Pallikoodam, a co-educational school for children between four and 17 years in Kerala’s Kottayam district, has set a bizarre rule for its students.
“Boys and girls will behave on campus with utmost respect towards each other,” a notice issued by the school earlier this year instructs. To ensure that, the schools wants “the distance between a boy and a girl at all times to be one meter.” The rules also mention that boys and girls in senior classes must avoid friendship with students in the lower classes.
Such regressive rules aren’t exactly uncommon in India’s educational institutions. For example, a number of engineering colleges in Chennai don’t allow boys and girls to talk to each other on campus.
But it is disappointing to see an institution like Pallikoodam, widely considered a liberal and culturally progressive school, to come up with such diktats. It’s also one of the top-ranked schools in Kerala.

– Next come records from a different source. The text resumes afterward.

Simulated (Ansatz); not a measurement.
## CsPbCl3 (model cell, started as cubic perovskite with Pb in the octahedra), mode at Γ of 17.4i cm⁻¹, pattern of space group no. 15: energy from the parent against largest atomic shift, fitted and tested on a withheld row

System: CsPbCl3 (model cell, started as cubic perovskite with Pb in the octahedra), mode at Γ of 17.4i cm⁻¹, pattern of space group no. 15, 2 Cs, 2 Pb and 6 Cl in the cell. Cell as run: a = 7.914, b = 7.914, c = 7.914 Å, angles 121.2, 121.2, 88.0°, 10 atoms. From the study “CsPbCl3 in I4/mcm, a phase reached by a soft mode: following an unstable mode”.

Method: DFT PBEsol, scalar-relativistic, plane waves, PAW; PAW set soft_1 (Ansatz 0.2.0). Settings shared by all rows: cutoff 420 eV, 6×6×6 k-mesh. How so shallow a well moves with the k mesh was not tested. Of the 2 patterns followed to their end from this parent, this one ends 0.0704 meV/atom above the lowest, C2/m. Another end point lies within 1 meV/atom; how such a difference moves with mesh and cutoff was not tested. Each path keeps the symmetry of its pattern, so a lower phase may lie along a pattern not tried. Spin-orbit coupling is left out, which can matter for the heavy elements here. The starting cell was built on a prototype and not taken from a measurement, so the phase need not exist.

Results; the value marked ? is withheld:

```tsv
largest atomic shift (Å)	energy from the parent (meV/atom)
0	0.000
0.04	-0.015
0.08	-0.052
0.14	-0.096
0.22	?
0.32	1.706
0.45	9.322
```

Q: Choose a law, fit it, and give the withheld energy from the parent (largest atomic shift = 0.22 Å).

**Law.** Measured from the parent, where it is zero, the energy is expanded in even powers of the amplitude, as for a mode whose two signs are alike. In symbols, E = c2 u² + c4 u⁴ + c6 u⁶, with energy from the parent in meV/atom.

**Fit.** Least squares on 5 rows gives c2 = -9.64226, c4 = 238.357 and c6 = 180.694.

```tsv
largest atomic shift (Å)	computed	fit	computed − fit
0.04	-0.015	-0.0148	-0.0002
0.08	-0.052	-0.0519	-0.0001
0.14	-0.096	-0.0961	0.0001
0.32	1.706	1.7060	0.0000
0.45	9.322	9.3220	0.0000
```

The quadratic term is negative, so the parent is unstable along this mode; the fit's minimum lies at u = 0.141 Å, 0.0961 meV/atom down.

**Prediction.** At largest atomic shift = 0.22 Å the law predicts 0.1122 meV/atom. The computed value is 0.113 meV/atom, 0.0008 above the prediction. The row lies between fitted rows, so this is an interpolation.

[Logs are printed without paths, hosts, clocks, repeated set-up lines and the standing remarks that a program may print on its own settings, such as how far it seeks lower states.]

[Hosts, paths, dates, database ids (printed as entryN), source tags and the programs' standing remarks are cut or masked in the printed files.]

Pallikoodam, established in 1967, is well known for trying innovative teaching methods. The school avoids examinations until the 8th grade and lays emphasis on extracurricular activities. It even teaches vegetable and fruit cultivation, pottery, paddy cultivation and fish culture to its students.
The school was founded by Mary Roy—mother of Man Booker prize winner Arundhati Roy—who fought against gender discrimination within the Syrian Christian community in Kerala. And Pallikoodam’s students often come from some of the more affluent families in Kerala.
Despite repeated attempts via telephone and email, the school has not responded to Quartz’s requests for comment on the rule.
“The irony is, the school is becoming everything it was once standing against,” Abraham Chandapillai, a lawyer and an alumnus of Pallikoodam, told Quartz. “Now I wouldn’t want to send my children to the school.”
“Interactions with girls made me a better person,” he added. “Otherwise I would have been a sexually frustrated, socially awkward man.”
Neena Singh, an educationist and executive director of Kolkata’s Akshar School, argued that the whole point of a co-educational school is to have boys and girls interact with each other. “Different emotions may come up, and you have to teach the students how to handle them,” Singh said. “Separation is not the answer. It only increases the curiosity.”
Pallikoodam’s decision to enforce strict rules for boys and girls may have roots in Kerala’s social environment.
“This (rule) is probably a reaction of sorts to some complaints or concerns raised by the public,” George Mathen, an alumnus of Pallikoodam and a graphic novelist, said. “Kerala’s society is yet to come to terms with an unconventional school like Pallikoodam.”
Kerala is the the only state in the country where females outnumber men. In 2011, its literacy rate stood at 94%, the highest in India (pdf). It also has the lowest maternal mortality rate and the lowest birth rate in the country.
Yet, Kerala remains an especially rigid and complex society, particularly for women. Gender discrimination is rampant and the state has a remarkably high rate of crime against women in the country. Work participation among women in the state also remains very poor. Of the entire unemployed population in Kerala, two-thirds are women.
While literacy among women in Kerala is close to 92%, many of them live in a largely patriarchal society where men are breadwinners, leaving women to engage in household activities only.
Writing in the Economic Times in 2013, economist Swaminathan Aiyar explained the situation:
Kerala is supposed to be a socialist paradise with the best social and gender indicators, frowning on economic growth and globalisation. But a look at the latest crime data suggests that even Kerala’s image as a civilised paradise for women is much exaggerated.
Crimes against women in Kerala are shockingly high. The rape rate in Kerala (2.9) is almost one and a half times the national rate (2.1). The rate of assault on women with intent to outrage their modesty is 10.7 in Kerala, thrice as high as the national average (3.7). The rate of insults related to the modesty of women is 1.4, against the national 0.8.
Kerala does far better than India overall in dowry deaths: its rate 0.1 against the national 0.7. Yet cruelty to women comes in at the rate of 15 per lakh population, almost double the national 8.8.